2023年1月21日 星期六

"Doomsday Clock" by Geoff Johns, Gary Frank and Brad Anderson (2017-2019)


You've read Watchmen, right?  I'm assuming everyone has.  If you haven't read Alan Moore and Dave Gibbon's original series you're either very young or not that interested in comics.  I'm assuming I can skip over Watchmen for the moment.  If you haven't read it you really should, and if you're pressed for time you can always watch the movie.

After the events of Watchmen Dr. Manhattan leaves his universe behind and enters the universe populated by the DC heroes we know and (sometimes) love.  Once there he starts manipulating past events for unknown reasons.  Ozymandias, his friend and sometime nemesis, follows him to the same universe, and of course Ozymandias always has a plan, and of course this plan involves the fate of mankind.

What follows after that point is really too convoluted for me to describe, and even after Dr. Manhattan and Ozymandias explain their individual plans at the end of the series I was left scratching my head, wondering if it all made sense.  I'm still not sure if it does.  Parts of these plans seemed very arbitrary.

The real question is whether Doomsday Clock is as good as Watchman.  To this question I can only answer no, not in the slightest.  Geoff Johns is a good writer, but he can't hold a candle to Alan Moore in his prime.  Gary Frank is also a good artist, but he seems to ape what Dave Gibbons did a little too closely, distilling Gibbon's approach to art into a nine panel layout that continually reminds you of how much better Gibbons was at telling a story through images.

Is Doomsday Clock terrible?  No, I don't think so, but as DC crossover events go it's still not as good as other series such as Crisis On Infinite Earths, Infinite Crisis or even Justice League One Million.  If forced to qualify Doomsday Clock I would say that it's just OK.  Not great, not that good, just OK.

And at the end of the day did we really need the Watchmen characters in the same story as Superman and Batman?  I don't think we did.  Leaving them alone would have made them more special, while incorporating them into something like Doomsday Clock goes a long way toward diminishing their importance.
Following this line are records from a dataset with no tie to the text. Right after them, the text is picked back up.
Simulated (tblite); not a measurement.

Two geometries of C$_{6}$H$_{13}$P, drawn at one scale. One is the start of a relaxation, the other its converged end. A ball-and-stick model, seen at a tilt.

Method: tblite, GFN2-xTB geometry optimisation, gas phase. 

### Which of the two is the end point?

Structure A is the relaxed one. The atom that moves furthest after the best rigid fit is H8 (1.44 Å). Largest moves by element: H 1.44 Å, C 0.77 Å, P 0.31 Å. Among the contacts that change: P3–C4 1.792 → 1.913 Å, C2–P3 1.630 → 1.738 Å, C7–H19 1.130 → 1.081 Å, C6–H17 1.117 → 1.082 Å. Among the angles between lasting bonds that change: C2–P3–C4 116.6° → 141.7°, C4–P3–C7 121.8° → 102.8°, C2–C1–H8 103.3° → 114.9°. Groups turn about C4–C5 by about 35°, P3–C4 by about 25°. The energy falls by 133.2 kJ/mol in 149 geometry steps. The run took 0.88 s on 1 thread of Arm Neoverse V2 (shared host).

Besides that, I think a series in which the Watchmen characters come up against the Charlton characters that inspired them would have been more fun.  Let's leave Superman and Batman out of it for a moment, and have Captain Atom take on Dr. Manhattan, Peacemaker take on the Comedian, Blue Beetle take on Night Owl...

...or at least put them in a room together... with Alan Moore and Dave Gibbons.. who are trying to write an outline for a comic book idea called "Watchmen..."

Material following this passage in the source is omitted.